Post # 1
I’m new to the waiting. But I’m known to get ahead of myself, which is exactly what I’m doing right now. My SO and I have been together for three years. This past April we moved in together and in August we got a puppy. And that felt really perfect to me. I’ve always wanted to get married, and him and I had mentioned it in passing that it will eventually happen, and I was perfectly comfortable with the idea of “eventually”. Just having him in my life, every day in any capacity felt good. I had even once said that I just wanted to be with him, married or not, it wouldn’t change anything.
But last week he made me breakfast in bed, on a random day, for no particular reason. As I crunched on a piece of bacon, it hit me, like a slap in the face, that I want to marry this guy. I mean, sure, I knew it before, but at that moment the realization came with urgency. My brain got the best of me. Fast forward a week later (now) and I have obsessively been planning a wedding in my head (and a secret pinterest board). When I can’t contain myself, I have let ideas slip out to my SO, and he’s welcomed all, not in the reluctant way I have come to expect of men when a wedding is mentioned. I know he’s going to propose in like two years (he insists on financial stability, and he’s currently in school), and I probably won’t actually get married until a year after that. We’re talking 2019 here. Yet, I have a wedding song and a guest list. And well, I’m feeling slightly crazy for planning a hypothetical wedding.

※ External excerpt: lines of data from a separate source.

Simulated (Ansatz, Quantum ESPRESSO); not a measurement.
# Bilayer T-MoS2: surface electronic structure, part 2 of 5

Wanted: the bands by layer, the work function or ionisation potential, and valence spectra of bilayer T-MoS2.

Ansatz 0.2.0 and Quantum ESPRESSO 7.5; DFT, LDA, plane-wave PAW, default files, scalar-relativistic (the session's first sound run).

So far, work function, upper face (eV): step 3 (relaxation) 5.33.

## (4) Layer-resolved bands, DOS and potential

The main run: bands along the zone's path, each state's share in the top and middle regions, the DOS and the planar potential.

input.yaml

Am I? Should I bring it down a notch and go back to being nonchalant (as much as I am capable of)? Or are there any bees out here planning “hypothetical” weddings as well?
Post # 2
Nothing wrong with looking forward to a wonderful lifetime together or dreaming of an amazing wedding. It sounds like he too is looking forward to all of that. Congratulations!
As time passes and you feel even more antsy, communicate to him in a mature way, how you are feeling and get a pulse of where things are. But no nagging or growing resentful. That will serve you no purpose.
It might help for you to journal your feelings about this when you feel overwhelmed or just come talk to us.
Also, while you’re planning your fantasy wedding in your head…. i would encourage you to stay grounded in reality. Work on the health of your relationship and work toward your personal goals. It’s going to help grow and refine you as a person and when the engagement finally happens and the wedding plannning begins, you’re going to be even more ready to be a fabulous wife because you cultivated all parts of yourself… and not just the ‘wedding planner’ in your head.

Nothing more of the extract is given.